The decision to choose Kemi Badenoch versus Robert Jenrick for the final two is proof, if any was needed, that Nigel Farage has scared the Tory party.
The Reform UK leader, and how to deal with him, became the main question for all the candidates in this lengthy four-month election to the point of irritation.
It has often been claimed there is no more duplicitous electorate than Tory MPs in a leadership contest, and once again they have gone to type.
Last night the final remaining centrist James Cleverly was eight votes ahead of his nearest rival, and now he is out with fewer votes than he had before.
What appears to have happened is that Team Jenrick, in a bid to outdo Ms Badenoch, lent too many votes to Mr Cleverly in the penultimate round with MPs. Panicking their man might be out, they called those votes back in.
There is a theory that Mr Cleverly tried to be a bit too clever by lending votes back to Mr Jenrick in the hope of keeping Ms Badenoch out.
There had been some suspicion though about the strength of support for Mr Cleverly, because only 16 of the MPs voting for the former foreign secretary had publicly declared.
But whatever game-playing took place, what is clear is that Tory MPs have made a cold calculation that the candidate chosen by Tory members needs to be from the right of the party.
This means members will now get to pick from the trans-sceptic culture warrior Ms Badenoch, and Mr Jenrick, a man who wants to cancel Britain’s commitment to the European Convention of Human Rights.
Mr Jenrick in particular has made a virtue of claiming he wants to retire Mr Farage.
But both are a reaction to an election where more Tory voters deserted them for Reform that went to the Lib Dems and Labour put together.

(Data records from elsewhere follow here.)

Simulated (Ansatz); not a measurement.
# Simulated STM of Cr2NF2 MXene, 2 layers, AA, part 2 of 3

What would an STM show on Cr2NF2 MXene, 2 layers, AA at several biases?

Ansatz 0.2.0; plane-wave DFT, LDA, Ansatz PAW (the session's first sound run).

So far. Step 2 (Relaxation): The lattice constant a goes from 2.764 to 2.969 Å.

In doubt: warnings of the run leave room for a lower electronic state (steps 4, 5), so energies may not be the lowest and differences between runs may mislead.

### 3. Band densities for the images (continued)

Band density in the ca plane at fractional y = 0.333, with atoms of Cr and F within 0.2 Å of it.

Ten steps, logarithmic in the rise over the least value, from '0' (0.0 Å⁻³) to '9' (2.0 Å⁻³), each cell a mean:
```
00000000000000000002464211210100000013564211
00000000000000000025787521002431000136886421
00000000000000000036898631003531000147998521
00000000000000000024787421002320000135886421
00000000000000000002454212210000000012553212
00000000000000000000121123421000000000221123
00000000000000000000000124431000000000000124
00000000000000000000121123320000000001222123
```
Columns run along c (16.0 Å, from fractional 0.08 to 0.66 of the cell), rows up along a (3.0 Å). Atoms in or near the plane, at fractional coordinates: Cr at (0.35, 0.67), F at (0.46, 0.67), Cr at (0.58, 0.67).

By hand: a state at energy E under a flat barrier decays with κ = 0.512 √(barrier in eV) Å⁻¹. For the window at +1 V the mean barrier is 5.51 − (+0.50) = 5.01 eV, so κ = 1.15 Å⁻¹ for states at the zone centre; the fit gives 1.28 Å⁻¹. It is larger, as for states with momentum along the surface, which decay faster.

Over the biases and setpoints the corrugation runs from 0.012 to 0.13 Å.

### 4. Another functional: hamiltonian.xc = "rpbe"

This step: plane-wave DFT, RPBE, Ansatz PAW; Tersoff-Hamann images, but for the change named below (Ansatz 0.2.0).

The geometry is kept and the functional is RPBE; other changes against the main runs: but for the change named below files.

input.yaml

The reason prime minister Sir Keir Starmer has a massive majority is because the right-wing vote split or stayed at home. Labour actually won with fewer votes than Jeremy Corbyn got when Boris Johnson hammered him.
Tory MPs now must hope one of these two hard-right candidates will help finish off Mr Farage.
It may however be a forlorn hope. One thing which has proven to be true over the years is that it is almost impossible to out Mr Farage - and that elections are won from the centre ground.
That centre ground has now been completely ceded to Labour and Sir Keir.